By Matt Broadhead
Editor’s Note: This article was written by frequent commenter Matt Broadhead (aka EmeraldTwinkie). We appreciate his contribution.
I’m a bit of a math nerd: I was a math major in college, and I was captain of my high school’s math team. The fact I’m willing to admit that shows you how much of one I am. One of the ways this manifests: I enjoy playing around with sports stats.
When I say “playing around with stats,” I mean “pulling data from various sources, collating them in spreadsheets, and analyzing them to answer questions.”

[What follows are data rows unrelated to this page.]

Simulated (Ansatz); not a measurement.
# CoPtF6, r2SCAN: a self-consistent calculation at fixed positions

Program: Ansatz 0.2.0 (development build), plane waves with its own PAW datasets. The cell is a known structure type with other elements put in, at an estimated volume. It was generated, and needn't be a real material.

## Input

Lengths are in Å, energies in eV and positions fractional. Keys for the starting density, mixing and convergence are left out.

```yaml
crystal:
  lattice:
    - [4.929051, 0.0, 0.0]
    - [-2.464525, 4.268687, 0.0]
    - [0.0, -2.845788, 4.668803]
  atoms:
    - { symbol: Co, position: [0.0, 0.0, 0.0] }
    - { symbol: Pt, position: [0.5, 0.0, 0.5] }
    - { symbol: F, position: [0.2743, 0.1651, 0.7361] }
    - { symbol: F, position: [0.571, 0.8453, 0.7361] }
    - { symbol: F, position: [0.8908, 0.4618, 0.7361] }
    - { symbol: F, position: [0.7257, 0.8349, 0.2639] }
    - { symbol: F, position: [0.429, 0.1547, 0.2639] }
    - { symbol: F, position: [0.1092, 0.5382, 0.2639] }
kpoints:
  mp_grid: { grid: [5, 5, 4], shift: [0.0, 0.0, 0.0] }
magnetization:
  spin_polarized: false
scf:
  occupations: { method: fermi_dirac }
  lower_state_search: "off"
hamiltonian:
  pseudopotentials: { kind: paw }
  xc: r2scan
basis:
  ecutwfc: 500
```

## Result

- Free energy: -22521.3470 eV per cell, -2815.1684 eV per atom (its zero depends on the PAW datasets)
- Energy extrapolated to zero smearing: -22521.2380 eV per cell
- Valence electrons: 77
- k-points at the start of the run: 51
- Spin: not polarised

About a week ago, I found myself once again wading through stats, looking for ways to tease apart individual players’ value and contributions, and I wondered how the performance of individual players in various stat categories game-by-game correlates to the team’s wins and losses. So, I pulled the individual advanced game logs from basketball-reference.com for each of the top 9 Wizards players (total minutes) and ran the numbers.
Here’s how to interpret this table:
- Each 3-digit decimal number is the Pearson (linear) correlation coefficient between the player’s performance in the metric (at the top of the column) in each game and the outcome of that game.
- Definitions of the metrics can be found by going here and clicking on “Glossary.”
- The correlation coefficient is a measure of how related two data series are: how often does a larger number in one series correspond to a larger number in the other — or in our case, how often does a larger number in a player’s particular game metric correspond to a win.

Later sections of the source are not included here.